Waide’s law practice emphasizes employment discrimination and civil rights cases. He is licensed to practice law in all state and federal courts in Mississippi, as well as the western district of Tennessee. He is admitted to practice before the United States Supreme Court, the United States Court of Federal Claims, the United States Court of Appeals for the Second Circuit, the United States Court of Appeals for the Fifth Circuit, and the United States Court of Appeals for the D.C. Circuit.  He is also a member of the American Board of Trial Advocates.

Six of Waide’s cases have been accepted by the United States Supreme Court, and he has never lost a case before that Court. Waide considers the most significant of those cases to be Reeves v. Sanderson Plumbing Products, Inc., which limited the authority of federal judges to overturn jury verdicts and Wyatt v. Cole, which abolished immunity provided to parties in cases brought under 42 U.S.C. Section 1983. Waide’s other Supreme Court cases are as follows:

Polk v. Dixie Ins. Co., 501 U.S. 1201 (1991)

Garner v. Ashley Furniture Industries, Inc., 548 U.S. 923 (2006)

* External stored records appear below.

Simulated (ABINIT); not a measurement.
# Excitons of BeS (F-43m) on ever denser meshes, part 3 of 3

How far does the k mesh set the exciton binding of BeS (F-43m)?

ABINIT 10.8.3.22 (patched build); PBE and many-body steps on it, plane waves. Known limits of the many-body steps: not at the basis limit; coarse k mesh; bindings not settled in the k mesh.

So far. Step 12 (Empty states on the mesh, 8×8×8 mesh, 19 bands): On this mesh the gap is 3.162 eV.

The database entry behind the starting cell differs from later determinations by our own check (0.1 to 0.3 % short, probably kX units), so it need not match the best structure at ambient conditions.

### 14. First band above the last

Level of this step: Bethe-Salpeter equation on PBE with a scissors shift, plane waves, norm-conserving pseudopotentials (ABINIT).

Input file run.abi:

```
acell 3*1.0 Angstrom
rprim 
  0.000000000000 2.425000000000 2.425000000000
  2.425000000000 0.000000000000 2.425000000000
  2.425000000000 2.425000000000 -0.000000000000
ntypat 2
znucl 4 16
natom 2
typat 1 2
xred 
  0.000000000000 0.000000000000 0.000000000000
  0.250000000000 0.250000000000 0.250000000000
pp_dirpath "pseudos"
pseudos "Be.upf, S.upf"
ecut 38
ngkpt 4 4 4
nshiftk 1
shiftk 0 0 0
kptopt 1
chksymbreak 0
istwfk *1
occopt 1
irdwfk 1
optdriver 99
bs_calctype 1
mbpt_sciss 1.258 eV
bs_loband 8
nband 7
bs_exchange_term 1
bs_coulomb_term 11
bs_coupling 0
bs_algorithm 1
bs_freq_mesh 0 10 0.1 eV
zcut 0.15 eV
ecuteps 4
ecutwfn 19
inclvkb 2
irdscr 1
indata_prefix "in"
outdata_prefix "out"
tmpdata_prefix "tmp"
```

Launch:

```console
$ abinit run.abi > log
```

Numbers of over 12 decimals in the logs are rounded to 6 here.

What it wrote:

Gibson v. Kilpatrick, 134 S.Ct. 2874 (2014)

Johnson v. City of Shelby, MS, 135 S. Ct. 346 (2014)

Waide’s efforts to change laws unfair to employees resulted in a well-known decision, McArn v. Allied-Bruce Terminix, Inc., 626 So. 2d 603 (Miss. 1993), which established a public policy exception to the employment-at-will doctrine.

According to the Mississippi Jury Verdict Reporter, Waide has tried more jury trials than any other Mississippi lawyer for each of the past five years.

Waide is a member of Mission Mississippi, a volunteer for the Salvation Army, a Tupelo-Lee Humane Society foster parent, and attends First United Methodist Church in Tupelo.

Waide is also a member of the Lee County Bar Association, the Mississippi Bar Association, the Fifth Circuit Bar Association, and the American Bar Association. Waide was the recipient of the NAACP Legal Award in 2006, was the recipient of the Unifest Humanitarian Award in 2007, received the Mississippi Sports Hall of Fame Unsung Heroes Award in 2008, received the Committee for King Community Service Award in 2012, was named to the Top 10 in the Mississippi Business Journal’s Leadership in Law in 2010, and received The Mississippi Bar Association’s Lawyer Citizen Award in 2014.  Waide is listed in “Best Lawyers in America.”

Waide is married to Rachel Pierce Waide, who is also a shareholder in the firm.